Will people stop making horror movies already!!
At Golden Village Marina Square last night, they were showing four horror films and one film with a cheesy title: Step Up 2 The Streets. What kind of a stupid selection is that?!
I picked one of the horror films. Better to risk traumatised sleepless nights than to suffer through a teen blockbuster wannabe.
Of course, we could have chosen not to watch a movie and just gone home. But I felt like watching a movie, okay? Even if it had to be horror.
For your general information, I hate horror films for the simple reason that I spook easily. It took me more than a year to get over The Ring. For the longest time, I couldn’t even look at the poster without breaking out in cold sweat.

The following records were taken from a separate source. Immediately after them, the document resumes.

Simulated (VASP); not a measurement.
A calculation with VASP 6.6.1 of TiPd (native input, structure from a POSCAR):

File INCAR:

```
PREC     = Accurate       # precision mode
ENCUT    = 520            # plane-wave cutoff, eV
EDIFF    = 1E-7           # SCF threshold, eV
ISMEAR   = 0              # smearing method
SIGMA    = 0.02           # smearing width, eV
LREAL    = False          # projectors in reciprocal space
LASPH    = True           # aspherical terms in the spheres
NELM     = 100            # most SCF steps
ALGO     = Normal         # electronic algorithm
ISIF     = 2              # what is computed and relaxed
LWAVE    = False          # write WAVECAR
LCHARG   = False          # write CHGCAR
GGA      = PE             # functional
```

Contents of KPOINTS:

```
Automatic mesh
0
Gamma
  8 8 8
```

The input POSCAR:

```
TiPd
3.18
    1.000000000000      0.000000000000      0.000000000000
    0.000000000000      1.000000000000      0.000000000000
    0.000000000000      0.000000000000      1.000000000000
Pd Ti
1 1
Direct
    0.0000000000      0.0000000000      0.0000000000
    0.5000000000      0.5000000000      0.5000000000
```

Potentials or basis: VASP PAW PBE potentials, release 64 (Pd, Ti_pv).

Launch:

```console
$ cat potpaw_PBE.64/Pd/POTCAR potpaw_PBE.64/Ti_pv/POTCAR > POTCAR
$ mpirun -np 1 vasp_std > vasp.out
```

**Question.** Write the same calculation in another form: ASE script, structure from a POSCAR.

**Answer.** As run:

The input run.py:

So I’m a little more than annoyed that we’re now inundated with more horror film selections than I can deal with. It’s like, every corner I turn, I see a horror movie poster featuring a freaky giant eyeball staring at me.
In fact, some corners even turn up dead bodies.
Although I have to admit that the dead body displays admirable marketing finesse, I must say I don’t care too much for it. I really don’t want to see dead bodies every corner I turn, thankyouverymuch.
Oh, stop already!
I didn’t fancy getting further acquainted with Ms Dead Body with her parts scattered around in separate evidence bags, so I chose not to watch Rule #1.
I chose The Screen at Kamchanod because the synopsis engaged my curiosity. I do enjoy a good storytelling, if not a good scare.
But it was a mistake.
The Screen at Kamchanod is a stupid, stupid movie.
It’s based on an actual news report in 1987 of a group of outdoor film projectionists hired to screen a movie in a spooky Thailand forest. The unlucky chaps reported that there was no audience until the end of the screening, at which time a mysterious group of people drifted out of a clump of trees and stood in front of the giant screen. And then they vanished into thin air.
The speculation is that the movie was screened specially for ghosts. Fast forward to 2007, which is when the film starts. A doctor takes it upon himself to unravel the mystery of that news report, in the process exposing himself and his friends to supernatural calamities.
The premise sounds good but everything else is really bad. The plot is weak and uses flashback tactics to try to impress you and gain your attention but ends up confusing you, instead.
You also get a main cast of psycho characters whose motivations aren’t adequately explained, who all seem to have been written into the plot for the sole purpose of conveniently moving the story along to its insipid conclusion.
You’ll probably find yourself spending most of 96 minutes asking questions that never get answered satisfactorily.
“Why is this doctor so determined to solve this senseless mystery at all costs?”
“How did he so conveniently find all the clues and leads he needed?”
“What the hell is wrong with his girlfriend?”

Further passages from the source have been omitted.